Notable features Edit

Stars Edit

Despite its size, Hydra contains only one reasonably bright star, Alphard, designated Alpha Hydrae. It is an orange giant of magnitude 2.0, 177 light-years from Earth. Its traditional name means "the solitary one". Beta Hydrae is a blue-white star of magnitude 4.3, 365 light-years from Earth. Gamma Hydrae is a yellow giant of magnitude 3.0, 132 light-years from Earth.[1]

Hydra has one bright binary star, Epsilon Hydrae, which is difficult to split in amateur telescopes; it has a period of 1000 years and is 135 light-years from Earth. The primary is a yellow star of magnitude 3.4 and the secondary is a blue star of magnitude 6.7. However, there are several dimmer double stars and binary stars in Hydra. 27 Hydrae is a triple star with two components visible in binoculars and three visible in small amateur telescopes. The primary is a white star of magnitude 4.8, 244 light-years from Earth. The secondary, a binary star, appears in binoculars at magnitude 7.0 but is composed of a magnitude 7 and a magnitude 11 star; it is 202 light-years from Earth. 54 Hydrae is a binary star 99 light-years from Earth, easily divisible in small amateur telescopes. The primary is a yellow star of magnitude 5.3 and the secondary is a purple star of magnitude 7.4.[1] N Hydrae (N Hya) is a pair of stars of magnitudes 5.8 and 5.9. Struve 1270 (Σ1270) consists of a pair of stars, magnitudes 6.4 and 7.4.

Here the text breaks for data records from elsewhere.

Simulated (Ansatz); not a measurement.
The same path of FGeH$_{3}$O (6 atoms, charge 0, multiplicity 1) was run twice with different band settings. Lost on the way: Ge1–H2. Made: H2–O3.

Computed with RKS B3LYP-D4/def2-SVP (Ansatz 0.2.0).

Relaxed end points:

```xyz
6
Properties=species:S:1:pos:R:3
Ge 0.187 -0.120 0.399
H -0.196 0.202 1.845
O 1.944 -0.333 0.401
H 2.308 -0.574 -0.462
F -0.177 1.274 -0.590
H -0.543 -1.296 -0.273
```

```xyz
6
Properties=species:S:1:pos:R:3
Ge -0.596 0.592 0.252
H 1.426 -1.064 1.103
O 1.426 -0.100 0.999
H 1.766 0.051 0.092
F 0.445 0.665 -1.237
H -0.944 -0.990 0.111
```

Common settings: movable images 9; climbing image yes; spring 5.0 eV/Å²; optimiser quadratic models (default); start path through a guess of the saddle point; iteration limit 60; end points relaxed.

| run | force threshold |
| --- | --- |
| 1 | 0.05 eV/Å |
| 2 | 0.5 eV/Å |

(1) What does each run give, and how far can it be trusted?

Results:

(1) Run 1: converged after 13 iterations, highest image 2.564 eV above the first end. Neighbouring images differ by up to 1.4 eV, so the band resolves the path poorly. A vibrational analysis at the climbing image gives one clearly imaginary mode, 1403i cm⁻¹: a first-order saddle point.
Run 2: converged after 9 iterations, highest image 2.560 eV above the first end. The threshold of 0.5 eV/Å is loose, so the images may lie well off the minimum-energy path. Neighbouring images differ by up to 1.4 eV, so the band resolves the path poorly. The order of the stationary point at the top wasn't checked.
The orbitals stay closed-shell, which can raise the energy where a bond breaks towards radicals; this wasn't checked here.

The other main named star in Hydra is Sigma, σ, Hydrae, which also has the name of Minaruja, from the Arabic for snake's nose. At magnitude 4.54, it is rather dim. The head of the snake corresponds to the Āshleshā nakshatra, the lunar zodiacal constellation in Indian astronomy.

Hydra is also home to several variable stars. R Hydrae is a Mira variable star 2000 light-years from Earth; it is one of the brightest Mira variables at its maximum of magnitude 3.5. It has a minimum magnitude of 10 and a period of 390 days. V Hydrae is an unusually vivid red variable star 20,000 light-years from Earth. It varies in magnitude from a minimum of 9.0 to a maximum of 6.6. Along with its notable color, V Hydrae is also home to at least two exoplanets.[2] U Hydrae is a semi-regular variable star with a deep red color, 528 light-years from Earth. It has a minimum magnitude of 6.6 and a maximum magnitude of 4.2; its period is 115 days.[1]

The constellation also contains the radio source Hydra A.

Deep-sky objects Edit

Hydra contains three Messier objects. M83, also known as the Southern Pinwheel Galaxy, is located on the border of Hydra and Centaurus, M68 is a globular cluster near M83, and M48 is an open star cluster in the western end of the serpent.[1]

NGC 3242 is a planetary nebula of magnitude 7.5, 1400 light-years from Earth. Discovered in 1785 by William Herschel, it has earned the nickname "Ghost of Jupiter" because of its striking resemblance to the giant planet.[3] 2600 light-years from Earth, tts blue-green disk is visible in small telescopes and its halo is visible in larger instruments.[1]

M48 (NGC 2548) is an open cluster that is visible to the naked eye under dark skies. Its shape has been described as "triangular"; this 80-star cluster is unusually large, more than half a degree in diameter, larger than the diameter of the full Moon.[1]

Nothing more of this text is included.